The Mississippi River/Gulf of Mexico Hypoxia Task Force (HTF) has made major strides in reducing point source nutrient pollution in the Gulf of Mexico watershed, and had some success in mitigating nonpoint source pollution through targeted nutrient reduction projects.  However, despite this progress, research supported by NOAA’s National Centers for Coastal Ocean Science (NCCOS) has reported that a further 59% reduction in the amount of nitrogen flowing down the Mississippi River in spring will be required to reduce the dead zone size to the 5,000 square kilometer goal set by the HTF.

The dead zone is a large region of low-dissolved-oxygen bottom waters (hypoxia) that forms every summer in the northern Gulf of Mexico because of nutrient inputs from the Mississippi River Basin and seasonal water column stratification. Gulf of Mexico hypoxia can kill stationary organisms such as shellfish, reduce reproductive capabilities in fish species, decrease the average size of shrimp caught, and, if it continues to form annually at its current high levels, may result in future declines in the abundance of fish populations.

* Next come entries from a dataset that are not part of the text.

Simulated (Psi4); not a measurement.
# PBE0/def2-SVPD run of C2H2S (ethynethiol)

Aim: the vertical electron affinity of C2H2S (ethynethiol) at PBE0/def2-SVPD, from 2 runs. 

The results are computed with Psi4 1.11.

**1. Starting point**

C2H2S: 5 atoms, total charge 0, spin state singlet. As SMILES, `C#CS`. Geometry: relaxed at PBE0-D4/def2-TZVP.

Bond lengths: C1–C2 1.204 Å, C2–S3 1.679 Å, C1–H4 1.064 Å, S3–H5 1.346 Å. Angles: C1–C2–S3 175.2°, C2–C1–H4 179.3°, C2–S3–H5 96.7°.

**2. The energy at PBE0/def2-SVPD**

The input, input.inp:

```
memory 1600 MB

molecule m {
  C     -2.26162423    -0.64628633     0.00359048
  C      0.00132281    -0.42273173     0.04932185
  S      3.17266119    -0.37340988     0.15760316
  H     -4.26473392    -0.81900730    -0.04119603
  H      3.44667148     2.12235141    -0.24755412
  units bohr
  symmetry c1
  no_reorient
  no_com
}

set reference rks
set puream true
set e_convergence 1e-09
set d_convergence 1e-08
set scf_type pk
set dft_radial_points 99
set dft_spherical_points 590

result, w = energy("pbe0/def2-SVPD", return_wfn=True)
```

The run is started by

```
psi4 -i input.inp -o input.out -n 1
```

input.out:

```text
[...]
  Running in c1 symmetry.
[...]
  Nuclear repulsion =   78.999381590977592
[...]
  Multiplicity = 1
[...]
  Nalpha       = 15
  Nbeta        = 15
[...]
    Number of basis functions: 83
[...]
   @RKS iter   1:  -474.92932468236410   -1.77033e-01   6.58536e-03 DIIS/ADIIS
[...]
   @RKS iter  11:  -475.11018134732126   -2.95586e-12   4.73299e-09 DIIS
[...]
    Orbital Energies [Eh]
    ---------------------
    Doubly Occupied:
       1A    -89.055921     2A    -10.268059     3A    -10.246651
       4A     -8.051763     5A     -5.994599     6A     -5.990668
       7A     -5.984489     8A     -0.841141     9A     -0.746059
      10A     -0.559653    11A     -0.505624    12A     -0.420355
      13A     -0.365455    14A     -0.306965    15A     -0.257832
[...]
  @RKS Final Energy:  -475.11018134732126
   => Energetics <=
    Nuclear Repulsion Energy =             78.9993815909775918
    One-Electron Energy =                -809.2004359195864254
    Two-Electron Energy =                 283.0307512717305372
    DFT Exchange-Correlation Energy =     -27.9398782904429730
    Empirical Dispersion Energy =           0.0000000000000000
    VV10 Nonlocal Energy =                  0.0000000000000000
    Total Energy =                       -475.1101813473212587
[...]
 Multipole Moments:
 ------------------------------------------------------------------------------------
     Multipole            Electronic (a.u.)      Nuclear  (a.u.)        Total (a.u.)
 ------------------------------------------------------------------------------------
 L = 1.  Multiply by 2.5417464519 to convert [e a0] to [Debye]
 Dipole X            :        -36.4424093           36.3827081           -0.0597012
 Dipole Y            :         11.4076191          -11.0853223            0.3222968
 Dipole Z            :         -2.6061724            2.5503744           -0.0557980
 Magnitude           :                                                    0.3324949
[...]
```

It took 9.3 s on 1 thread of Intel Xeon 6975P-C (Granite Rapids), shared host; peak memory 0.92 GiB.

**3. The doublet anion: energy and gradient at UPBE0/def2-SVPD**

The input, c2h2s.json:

Policymakers developed goals to reduce the area extent of hypoxia because of these ecological, economic, and commercial fisheries impacts. Sufficient progress through voluntary and incentive-based non-point source nutrient reduction programs, however, remains elusive after 15 years of effort. The most recent measurement of 8,776 square miles earlier this month marks the largest dead zone measured since mapping of the area began in 1985 — an area about the size of New Jersey.

Load–response curves for the individual models, with the ensemble mean curve, 95% credible interval (Cis) accounting for deterministic uncertainty (shaded area), and 95% predictive intervals accounting for prediction error (averaged across a 5-year period) and deterministic uncertainty (gray solid lines). Gray dotted vertical and horizontal lines indicate the mean hypoxic area expected in response to a 20% load reduction from the 1980–1996 long-term average, and the mean load reduction required to achieve the 5,000-km squared Task Force goal. For comparison, observations (70) from 1985 to 2011 for years when the loads were below the 1980–1996 baseline are superimposed on the graph for normal years (filled circles) and wind/storm years (open boxes). Credit: The University of Michigan

The HTF has a goal to reduce the  areal extent of the hypoxic zone to 5,000-square kilometers by 2035.The HTF also set an interim 20 percent load reduction target of spring nitrogen loading from the Mississippi River by 2025 as part of their adaptive management process. To ensure they set the right nutrient reduction target to reach the dead zone size goal, they asked modelers to (1) reassess the loading reduction required to achieve the 2035 goal and (2) to determine the effect of the 20 percent interim load reduction.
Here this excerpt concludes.